PORTLAND – Transportation leaders project that the amount of freight moving by train will double by 2020, putting stress on the region's already busy rail and highway systems.

Truck and barge traffic also will grow, although not at the rate predicted for rail, a transportation consultant told the Port of Portland Commission this week. The growth signals an improving economy and also points up the need to address issues such as crowding in the "Portland triangle," where train volumes already exceed capacity.

Cambridge Systematics transportation consultant Lance Grenzeback said this is a good time to talk about such concerns.

Grenzeback pointed out that the Class One railroads, including the Union Pacific Railroad and the Burlington Northern Santa Fe Railway, although stable and competitive, lack the funds to invest in hugely expensive improvements to infrastructure, from new rail lines to new equipment.
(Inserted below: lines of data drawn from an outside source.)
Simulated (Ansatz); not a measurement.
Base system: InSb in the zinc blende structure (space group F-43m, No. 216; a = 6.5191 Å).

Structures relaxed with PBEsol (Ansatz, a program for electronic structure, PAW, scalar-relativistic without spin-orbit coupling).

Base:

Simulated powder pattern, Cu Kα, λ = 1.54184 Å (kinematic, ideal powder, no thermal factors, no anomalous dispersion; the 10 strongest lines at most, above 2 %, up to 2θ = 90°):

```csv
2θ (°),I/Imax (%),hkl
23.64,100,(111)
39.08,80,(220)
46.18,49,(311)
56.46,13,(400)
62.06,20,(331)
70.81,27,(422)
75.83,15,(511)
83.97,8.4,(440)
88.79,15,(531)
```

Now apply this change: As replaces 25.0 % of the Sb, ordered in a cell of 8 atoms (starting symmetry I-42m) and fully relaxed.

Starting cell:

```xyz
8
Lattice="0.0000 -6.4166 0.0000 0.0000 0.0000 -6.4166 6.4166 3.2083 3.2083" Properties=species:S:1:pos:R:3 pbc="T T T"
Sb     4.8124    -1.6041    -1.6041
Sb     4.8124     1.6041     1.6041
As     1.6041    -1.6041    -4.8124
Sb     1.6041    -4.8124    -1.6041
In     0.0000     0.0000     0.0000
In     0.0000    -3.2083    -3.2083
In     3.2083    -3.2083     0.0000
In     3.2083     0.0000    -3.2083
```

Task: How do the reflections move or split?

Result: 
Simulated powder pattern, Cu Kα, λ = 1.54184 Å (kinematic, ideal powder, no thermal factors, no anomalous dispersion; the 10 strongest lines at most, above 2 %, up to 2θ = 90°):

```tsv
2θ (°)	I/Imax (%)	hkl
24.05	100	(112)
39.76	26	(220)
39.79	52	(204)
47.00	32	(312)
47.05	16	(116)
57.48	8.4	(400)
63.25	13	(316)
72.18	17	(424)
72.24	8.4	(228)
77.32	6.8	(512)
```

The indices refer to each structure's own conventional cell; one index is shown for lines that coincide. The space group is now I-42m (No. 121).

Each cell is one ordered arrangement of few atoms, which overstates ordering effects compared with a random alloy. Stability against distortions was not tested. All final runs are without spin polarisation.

Jay Waldron, president of the port commission, said that while he feels well-informed about air and maritime matters, Grenzeback's report pointed out gaps in his railway knowledge. Port commissioners plan to hold a lengthier session to focus on the future of rail freight.

Some 19.5 million tons of freight, from chemicals and farm products to merchandise, now come to the state annually by rail. Some 13.5 million tons of Oregon products, including lumber, pulp and paper, and foods, are shipped out of the state.

Trucks transport roughly four times as much freight as rail, and barges on the Columbia and Snake rivers handle about a fourth as much, but neither mode is forecast to see the same level of growth as trains.